Summer holidays. Six weeks that, when you’re ten or eleven, seem to stretch out endlessly before you. The days are long, there’s no school and often not much to do, so you have to find ways to occupy yourself. For me, that often meant the cinema, or running around in the fields and building dens with my friends and my little brother. For Scotty Smalls (Tom Guiry), a recent transplant to a small town, the summer of 1962 means learning to play baseball with a group of new friends, growing up a bit and trying to get a precious baseball back from the monstrous dog that lives just next to the Sandlot where he and his friends practice.
Coming-of-age cinema is perhaps the one kind of filmic storytelling to which we can all relate. While everyone’s specific experiences will be different, we all go through similar emotional journeys as we grow up. The Sandlot contains many of these experiences; learning to make friends, becoming part of a tight knit group, relating to the adults in our lives, experiencing our first attractions, and conquering our fears, whether they are well founded or not.

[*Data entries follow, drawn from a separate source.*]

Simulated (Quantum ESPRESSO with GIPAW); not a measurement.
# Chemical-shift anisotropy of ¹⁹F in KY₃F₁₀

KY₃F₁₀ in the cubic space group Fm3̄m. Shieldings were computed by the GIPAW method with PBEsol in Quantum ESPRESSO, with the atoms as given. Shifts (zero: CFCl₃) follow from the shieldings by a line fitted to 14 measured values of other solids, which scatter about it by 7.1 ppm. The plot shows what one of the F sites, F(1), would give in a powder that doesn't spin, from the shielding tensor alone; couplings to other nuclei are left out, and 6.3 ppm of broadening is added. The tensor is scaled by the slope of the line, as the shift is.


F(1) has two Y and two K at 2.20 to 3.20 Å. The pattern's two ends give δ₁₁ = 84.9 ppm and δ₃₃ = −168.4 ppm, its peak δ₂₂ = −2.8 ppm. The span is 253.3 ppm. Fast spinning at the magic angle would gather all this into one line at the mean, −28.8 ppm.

These are the things The Sandlot captures well. It’s a great summer film. Watching it, you get right back to that feeling of the long summers of childhood, the sense of aimlessness and how that sometimes led to moments that, while small in retrospect, were still significant and felt bigger and more adventurous at the time. This is something we see through Scotty’s eyes throughout the film. As their friendship is founded, we get a real sense of the nine boys as a group, of the dynamics between them, and of their time together. We see the camaraderie and the good natured way they poke fun at each other on the sandlot, but also that their friendship extends far beyond there.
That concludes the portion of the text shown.